The curious case of shell commands, or how "this bug is required by POSIX" -- Volution Notes

Some context

(For those interested only in the glibc and POSIX issues, see at the end.)

I use Linux almost everywhere, from laptops and desktops to servers and routers, and over the course of many years I've written quite a few bash scripts that ease my interaction with all of these.

The usual "stack" that ties all of these together is composed of:

bash, obviously for scripting;
ssh, for remote execution;
i3, the window manager for desktop environments;
screen, for terminal multiplexing;
tmux, for terminal multiplexing;
dtach, for launching processes in background while still being able to access them if needed;
(among many other tools like coreutils and friends, grep, sed, sort, find, xargs, rsync, plus other smaller C, Go or Rust based tools; but all of these are not the subject of this article;)

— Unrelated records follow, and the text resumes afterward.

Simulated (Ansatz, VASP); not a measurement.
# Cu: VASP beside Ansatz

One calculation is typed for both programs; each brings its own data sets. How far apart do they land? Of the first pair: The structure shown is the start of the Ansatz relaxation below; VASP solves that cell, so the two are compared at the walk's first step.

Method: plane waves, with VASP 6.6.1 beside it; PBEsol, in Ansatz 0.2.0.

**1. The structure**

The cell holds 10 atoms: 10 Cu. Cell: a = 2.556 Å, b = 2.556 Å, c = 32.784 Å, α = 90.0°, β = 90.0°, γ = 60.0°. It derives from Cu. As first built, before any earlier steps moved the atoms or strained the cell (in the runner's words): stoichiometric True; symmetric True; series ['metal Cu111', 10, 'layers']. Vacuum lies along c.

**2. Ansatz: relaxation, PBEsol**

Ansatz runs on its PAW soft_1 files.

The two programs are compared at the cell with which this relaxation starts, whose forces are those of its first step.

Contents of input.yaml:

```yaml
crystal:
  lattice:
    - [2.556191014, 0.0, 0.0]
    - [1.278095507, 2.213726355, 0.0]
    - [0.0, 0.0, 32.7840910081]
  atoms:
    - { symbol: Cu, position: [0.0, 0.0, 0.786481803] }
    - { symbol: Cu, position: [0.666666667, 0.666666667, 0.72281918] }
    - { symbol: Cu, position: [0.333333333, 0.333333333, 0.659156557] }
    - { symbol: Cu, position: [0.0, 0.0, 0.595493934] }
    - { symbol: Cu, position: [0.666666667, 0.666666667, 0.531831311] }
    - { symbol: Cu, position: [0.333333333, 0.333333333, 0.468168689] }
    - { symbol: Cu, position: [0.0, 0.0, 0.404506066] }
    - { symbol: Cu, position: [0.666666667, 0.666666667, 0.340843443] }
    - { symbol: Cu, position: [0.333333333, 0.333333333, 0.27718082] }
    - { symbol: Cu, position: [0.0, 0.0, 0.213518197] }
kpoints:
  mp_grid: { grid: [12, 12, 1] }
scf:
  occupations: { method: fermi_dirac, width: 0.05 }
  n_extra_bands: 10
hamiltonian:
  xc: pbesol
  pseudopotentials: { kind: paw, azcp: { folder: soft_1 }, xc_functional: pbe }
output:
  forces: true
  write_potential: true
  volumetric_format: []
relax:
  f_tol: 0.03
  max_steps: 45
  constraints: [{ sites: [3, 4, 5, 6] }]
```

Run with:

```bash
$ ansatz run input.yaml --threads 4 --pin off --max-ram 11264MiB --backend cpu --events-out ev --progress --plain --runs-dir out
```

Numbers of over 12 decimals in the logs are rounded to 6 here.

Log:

What do all of the former have in common? They all provide some sort of functionality, but by themselves they don't actually do anything; they are meant to delegate the actual work to other tools.

So what is the problem you ask? Nothing really... Everything is fine... No planes are falling from the sky... Nobody is running around screaming while on fire... Everything is business as usual, unless you want to write some wrapper scripts that takes arbitrary user input and delegates that to one of these, and many other, broken tools...

And just for completeness I'll throw in some other tools that fit the bill:

make (and any other variant or derivate), for build systems;
ninja, my favorite build system, and lightweight DAG job scheduler and executer;

Root of all evil

As many of you have guessed, because we live in a UNIX world, many of these tools delegate the actual tool execution to the glibc system(3) function, which ends-up calling sh(1p) (most likely bash) with the -c argument. As opposed to doing the correct thing and just calling execve(2)...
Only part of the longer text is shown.